NQ Minerals reports improved production at Hellyer
NQ Minerals announced on Monday that its flagship Hellyer Mine in Tasmania, Australia, has successfully increased production and processing rates up to 165 tonnes per hour, with plans being finalised to increase production further to 180 tonnes per hour, or around 1.5 million tonnes per annum.
The company had previously said that the operations had been undergoing processing circuit modifications since the end of June, with that work achieving an average annualised production rate of 1.23 million tonnes per annum for the months of July and August.

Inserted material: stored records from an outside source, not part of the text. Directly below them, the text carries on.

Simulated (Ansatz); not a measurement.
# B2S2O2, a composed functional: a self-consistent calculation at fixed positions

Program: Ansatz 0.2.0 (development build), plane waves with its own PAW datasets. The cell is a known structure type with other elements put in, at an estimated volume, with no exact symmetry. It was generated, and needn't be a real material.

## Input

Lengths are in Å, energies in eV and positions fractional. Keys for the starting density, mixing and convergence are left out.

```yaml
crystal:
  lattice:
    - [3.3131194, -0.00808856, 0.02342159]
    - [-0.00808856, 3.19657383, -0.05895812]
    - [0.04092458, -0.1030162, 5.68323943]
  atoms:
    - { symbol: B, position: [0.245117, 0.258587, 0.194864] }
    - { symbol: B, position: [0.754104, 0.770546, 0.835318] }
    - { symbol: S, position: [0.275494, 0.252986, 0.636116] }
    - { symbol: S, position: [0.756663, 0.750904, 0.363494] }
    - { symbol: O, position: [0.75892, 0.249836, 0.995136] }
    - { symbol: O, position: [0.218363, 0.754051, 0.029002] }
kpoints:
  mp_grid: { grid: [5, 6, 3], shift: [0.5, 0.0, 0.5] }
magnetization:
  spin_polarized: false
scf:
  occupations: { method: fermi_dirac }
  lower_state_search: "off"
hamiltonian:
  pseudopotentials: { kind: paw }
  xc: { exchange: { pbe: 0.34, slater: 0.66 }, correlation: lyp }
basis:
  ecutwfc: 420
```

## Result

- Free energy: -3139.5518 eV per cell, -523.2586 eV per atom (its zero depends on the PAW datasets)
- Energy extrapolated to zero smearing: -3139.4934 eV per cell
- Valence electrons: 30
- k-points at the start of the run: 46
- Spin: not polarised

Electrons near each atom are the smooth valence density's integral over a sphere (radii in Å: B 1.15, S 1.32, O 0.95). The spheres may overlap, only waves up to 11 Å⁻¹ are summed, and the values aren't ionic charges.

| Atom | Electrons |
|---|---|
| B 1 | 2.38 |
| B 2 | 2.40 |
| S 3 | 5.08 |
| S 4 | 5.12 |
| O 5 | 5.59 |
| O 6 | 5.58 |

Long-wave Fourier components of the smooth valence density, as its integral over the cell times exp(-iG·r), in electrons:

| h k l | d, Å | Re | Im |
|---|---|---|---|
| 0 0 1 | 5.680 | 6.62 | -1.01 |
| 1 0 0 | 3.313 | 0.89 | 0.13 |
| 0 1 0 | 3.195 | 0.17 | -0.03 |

It said it was a “very significant” increase from first quarter performance of 0.905 million tonnes per annum and second quarter rates of 1.01 million tonnes per annum, and compared to 2019 full year plant throughput at Hellyer totalling 0.84 million tonnes, or an average of 103 tonnes per hour and 92% plant availability.
During the transition to higher production rates, it became evident that production levels of more than 1.2 million tonnes per annum could be possible, and as a result NQ Minerals said it had agreed with Hellyer’s management to continue the throughput increase initiative and associated investment, with a view to a revised long-term maximum production target of 1.5 million tonnes per annum.
“This is an outstanding result for our Hellyer operations,” said executive chairman David Lenigas.
“The board and I are highly impressed by the systematic and pragmatic approach taken by the Hellyer management and site staff in preparing for and then delivering this program to increase throughput at Hellyer.”
Lenigas said the company had seen “very significant” improvements in a short period of time, with the significant increase in performance said to be “well-ahead” of its original mining and processing schedule, completed with minimal capital outlay.
“The opportunity to continue this initiative and further increase our lead and zinc concentrates output will certainly improve financial returns and manage our business risk.”